CG52523 - Share exchange: TCGA92/S135: qualifying conditions: general

The relevant conditions for TCGA92/S135 to apply are

  • Acquiring company B either holds, or as a consequence of the exchange will hold, more than one quarter of the ordinary share capital of target company A, see TCGA92/S135(2) Case 1 below,

or

  • The shares or debentures are issued as a result of a general offer made to the members of company A, or to any class of them, in the first instance on a condition which if it is satisfied would give company B control of company A, see TCGA92/S135(2) Case 2 below,

or

  • Company B holds, or as a consequence of the exchange will hold, the greater part of the voting power of company A, see TCGA92/S135(2) Case 3.

If, on or after 1 December 2003, company A holds some of its own shares in treasury those shares don’t count as issued share capital when it comes to deciding whether the conditions are met (see CG50287).

TCGA92/S135 (2) Case 1

To satisfy the first test, company B must hold the shares directly. Therefore, an acquisition by a wholly owned subsidiary of company B in exchange for an issue of shares by company B would not satisfy the test. Ordinary share capital has the same meaning as in CTA2010/S1119 and ITA 2007 part 16, that is all the issued shares except those that have a right to a dividend at a fixed-rate but which have no other right to share in the profits of the company. It is extended by Section 135(4) to include rights of unit holders in unit trusts and interests in companies without issued share capital which are possessed by their members.

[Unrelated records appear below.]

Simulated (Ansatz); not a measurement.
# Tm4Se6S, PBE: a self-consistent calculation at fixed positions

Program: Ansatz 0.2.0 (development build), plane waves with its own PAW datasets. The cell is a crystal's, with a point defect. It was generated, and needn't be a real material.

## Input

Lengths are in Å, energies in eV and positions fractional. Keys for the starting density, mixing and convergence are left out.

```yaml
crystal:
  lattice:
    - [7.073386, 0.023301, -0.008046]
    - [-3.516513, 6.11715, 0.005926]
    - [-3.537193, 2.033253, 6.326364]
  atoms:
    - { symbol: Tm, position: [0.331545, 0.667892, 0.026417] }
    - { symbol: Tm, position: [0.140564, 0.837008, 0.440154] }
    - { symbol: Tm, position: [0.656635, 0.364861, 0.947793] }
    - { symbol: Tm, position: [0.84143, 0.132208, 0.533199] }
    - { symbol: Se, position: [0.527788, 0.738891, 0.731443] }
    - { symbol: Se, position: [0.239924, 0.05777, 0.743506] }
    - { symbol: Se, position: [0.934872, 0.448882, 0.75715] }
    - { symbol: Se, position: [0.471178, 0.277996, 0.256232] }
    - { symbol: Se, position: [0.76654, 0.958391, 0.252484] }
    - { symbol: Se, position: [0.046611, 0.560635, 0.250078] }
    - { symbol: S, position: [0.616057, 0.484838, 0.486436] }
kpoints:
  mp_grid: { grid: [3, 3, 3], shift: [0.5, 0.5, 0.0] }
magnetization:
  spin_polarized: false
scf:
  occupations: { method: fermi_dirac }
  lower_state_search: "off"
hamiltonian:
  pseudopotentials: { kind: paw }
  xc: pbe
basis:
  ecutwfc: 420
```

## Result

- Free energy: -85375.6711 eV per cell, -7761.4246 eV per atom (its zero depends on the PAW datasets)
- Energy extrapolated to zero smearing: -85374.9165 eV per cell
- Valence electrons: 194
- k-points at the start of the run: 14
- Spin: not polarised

HMRC guidance on the meaning of “ordinary share capital” can be found in the Company Taxation Manual at pages CTM00511 to 00516.

TCGA92/S135 (2) Case 2

The second test will only apply if a company declares unconditional a general offer which was originally conditional on sufficient acceptances being received to give it control of company A. For example, company B could write to all the shareholders in company A and offer to acquire their shares provided the offer is accepted by holders of 90 per cent of the issued share capital. Whilst the offer was still open company B could drop this condition. TCGA92/S135 would then apply to any shares in company A which were exchanged for shares in or debentures of company B even if the offer was unsuccessful.

(Control is defined at CTA 2010/S450)

TCGA92/S135 (2) Case 3

The third test was introduced in 1992 to comply with EC law. It applies to exchanges made on or after 1 January 1992.